The best international cities score their accolades by being places in which you can step out at either 3pm or 3am and find something happening. Think Berlin, Amsterdam, Tokyo, Barcelona and New York. A great city is rarely one that sticks to traditional hours of trade.
As an emerging New World City, Brisbane is striving for that kind of international reputation. It’s an ambition that rests on political will as much as the city’s willingness to embrace new narratives about who we are and how we operate.
So what is the story we’re currently telling about our city at night?
Earlier this month, Labor lord mayoral candidate Tracey Price unveiled her party’s arts and nightlife policy with a view that Brisbane should no longer be seen as a “sleepy city”.
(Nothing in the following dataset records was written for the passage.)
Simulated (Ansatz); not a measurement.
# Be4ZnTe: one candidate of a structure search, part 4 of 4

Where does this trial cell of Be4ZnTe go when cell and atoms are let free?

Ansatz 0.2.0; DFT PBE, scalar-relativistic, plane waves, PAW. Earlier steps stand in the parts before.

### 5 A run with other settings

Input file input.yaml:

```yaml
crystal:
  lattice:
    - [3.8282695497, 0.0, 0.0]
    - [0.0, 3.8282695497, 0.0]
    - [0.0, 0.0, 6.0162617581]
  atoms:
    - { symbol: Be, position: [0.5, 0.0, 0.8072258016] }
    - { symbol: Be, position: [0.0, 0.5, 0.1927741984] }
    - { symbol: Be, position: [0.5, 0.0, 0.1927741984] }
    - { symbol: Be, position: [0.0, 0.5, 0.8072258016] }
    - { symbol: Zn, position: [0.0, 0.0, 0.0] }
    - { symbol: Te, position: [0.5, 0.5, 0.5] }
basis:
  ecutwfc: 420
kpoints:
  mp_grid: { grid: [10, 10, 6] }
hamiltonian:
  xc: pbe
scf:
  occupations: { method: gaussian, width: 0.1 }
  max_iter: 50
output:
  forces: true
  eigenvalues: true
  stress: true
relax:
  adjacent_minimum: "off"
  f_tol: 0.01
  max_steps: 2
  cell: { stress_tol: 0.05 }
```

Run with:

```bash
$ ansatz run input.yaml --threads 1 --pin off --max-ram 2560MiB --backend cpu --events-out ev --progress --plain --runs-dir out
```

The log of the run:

“We’re trying to make sure we bring our nightlife in our city and our suburbs to life,” she said, proposing cheaper late-night transport and support for more dining and entertainment outside normal business hours.
Greens mayoral candidate Jonathan Sriranganathan weighed in with similar proposals and a call for more funding for live music and performing arts.
The incumbent LNP administration and civic cabinet chair for community, arts and night-time economy, Vicki Howard, backed its past and ongoing efforts to balance competing priorities and the budget.
“We’ve worked with businesses to grow and enhance our traditional late-night precincts, like the CBD and Fortitude Valley,” Howard told me when I asked about Brisbane’s night-time economy.
“Through our vision and planning, we’ve also added a range of exciting new entertainment precincts to Brisbane, including Howard Smith Wharves, Fish Lane, South City Square and West Village.
“We will continue to enhance our traditional entertainment precincts while identifying exciting new opportunities.”
It’s true that Howard Smith Wharves has been transformative for Brisbane and is now crucial to our identity. But other precincts, like Fortitude Valley on a bad night, show signs of fraying and becoming iconic for the wrong reasons.
Brisbane’s nightlife has become an election issue, but it taps into a conversation cities around the world have been having for the past decade – and one Brisbane needs to take seriously well into the future.
How can we build a 24-hour economy, and who should be responsible for it?
While they might not sound like real jobs, many cities across the globe are appointing “night mayors” and “night tsars” to take on this role.
Amsterdam was the first to hire a night mayor in 2014. New York established an Office of Nightlife a few years later, while Washington, Boston and Atlanta appointed similar divisions in the years since.
In 2021, our neighbours in NSW followed suit, appointing Michael Rodrigues as the state’s first 24-Hour Economy Commissioner.
A former Time Out executive, Rodrigues brought a wealth of knowledge about Sydney’s food and culture scene to the role. But it’s about more than being a tastemaker or a fun guy to go out on the town with.
“[It’s] really to champion nightlife at state government level and then co-ordinate across all aspects of state government that touch on the going-out ecosystem,” he says.
In simple terms, that means lobbying state agencies across departments such as police, transport, health and planning, and working with councils on strategies for specific areas.
Rodrigues is keen to dispel the myth that a 24-hour economy is just about staying up to get drunk.
“I try to stay pretty agnostic about what the entertainment form is,” he says. “I’m as much for live music as I am for comedy as I am for board games or a walk on the beach with an ice-cream.
“I want to help the market create the options and then let the market decide.”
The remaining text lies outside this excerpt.